Maganlal Barela killed his five daughters
Maganlal Barela

India's Supreme Court has stayed the death penalty of a man found guilty of beheading his five daughters by 24 hours.

The execution of Maganlal Barela, a resident of Sehore district in the northern Indian state of Madhya Pradesh, was to have been carried out on Friday morning. However, local reports say it has been postponed on orders of Chief Justice P Sathasivam.

Barela is being held at the state's Central Jail, which is in Jabalpur district. He was scheduled to die by hanging. The Deccan Herald says Barela's petition has been tagged, with several other death row inmates. It is understood that these petitions ask for cancellation of capital punishment on various grounds.

The stay order on the execution was issued after members of the People's Union for Democratic Rights (PUDR) approached the country's apex court. According to a report in the Business Standard, PUDR activists went on Thursday night to the residence of the Chief Justice, who ordered the stay at midnight.

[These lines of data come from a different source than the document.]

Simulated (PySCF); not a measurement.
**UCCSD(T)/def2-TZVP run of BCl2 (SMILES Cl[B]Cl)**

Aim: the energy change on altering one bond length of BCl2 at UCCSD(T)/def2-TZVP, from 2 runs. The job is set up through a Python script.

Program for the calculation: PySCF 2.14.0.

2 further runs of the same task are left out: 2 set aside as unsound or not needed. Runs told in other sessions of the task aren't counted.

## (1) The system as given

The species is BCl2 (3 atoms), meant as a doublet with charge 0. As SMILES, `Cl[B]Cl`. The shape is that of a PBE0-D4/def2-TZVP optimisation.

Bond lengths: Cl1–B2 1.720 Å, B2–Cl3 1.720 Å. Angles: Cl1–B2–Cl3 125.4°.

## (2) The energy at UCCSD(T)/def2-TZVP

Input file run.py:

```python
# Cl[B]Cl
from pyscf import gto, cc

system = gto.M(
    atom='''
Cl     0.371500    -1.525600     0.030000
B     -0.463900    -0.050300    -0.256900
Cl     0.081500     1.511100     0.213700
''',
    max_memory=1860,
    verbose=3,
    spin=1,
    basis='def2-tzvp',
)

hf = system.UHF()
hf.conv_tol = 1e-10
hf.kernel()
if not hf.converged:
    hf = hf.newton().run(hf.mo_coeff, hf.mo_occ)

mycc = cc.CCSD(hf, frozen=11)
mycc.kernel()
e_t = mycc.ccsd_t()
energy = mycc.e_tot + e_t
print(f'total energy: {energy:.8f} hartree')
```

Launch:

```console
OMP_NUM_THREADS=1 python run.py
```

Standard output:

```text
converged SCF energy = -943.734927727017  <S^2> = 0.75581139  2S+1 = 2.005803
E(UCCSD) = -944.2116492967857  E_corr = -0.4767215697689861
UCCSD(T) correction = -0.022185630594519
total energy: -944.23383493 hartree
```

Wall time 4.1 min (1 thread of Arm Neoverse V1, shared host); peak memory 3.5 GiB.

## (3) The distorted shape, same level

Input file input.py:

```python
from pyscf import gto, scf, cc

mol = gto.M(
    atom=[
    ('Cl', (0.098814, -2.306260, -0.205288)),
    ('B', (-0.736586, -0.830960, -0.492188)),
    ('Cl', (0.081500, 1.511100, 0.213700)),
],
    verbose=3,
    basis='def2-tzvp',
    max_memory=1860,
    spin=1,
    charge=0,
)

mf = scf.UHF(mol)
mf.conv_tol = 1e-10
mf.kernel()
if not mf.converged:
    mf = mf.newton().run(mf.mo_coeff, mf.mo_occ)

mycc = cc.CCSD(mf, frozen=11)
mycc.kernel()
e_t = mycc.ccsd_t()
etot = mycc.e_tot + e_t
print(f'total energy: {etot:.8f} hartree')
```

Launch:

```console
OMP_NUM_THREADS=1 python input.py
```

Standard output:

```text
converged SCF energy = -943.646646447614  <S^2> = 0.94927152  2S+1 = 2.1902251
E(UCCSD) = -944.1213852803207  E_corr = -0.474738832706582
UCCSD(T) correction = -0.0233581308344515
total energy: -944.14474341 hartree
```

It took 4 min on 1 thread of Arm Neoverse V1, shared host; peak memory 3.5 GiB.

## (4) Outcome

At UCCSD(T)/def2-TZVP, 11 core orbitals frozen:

Barela was found guilty in June three years ago, of killing his daughters, whose ages ranged from 12 months to six years. He killed them by beheading them with an axe, in a property dispute involving his two wives.

He was charged for murder under Section 302 of the Indian Penal Code (IPC) and awarded capital punishment in February 2011.

In July, Barela made a plea for clemency to President Pranab Mukherjee but it was rejected. A subsequent plea to convert the death penalty to life imprisonment was rejected by the Madhya Pradesh High Court and the Supreme Court.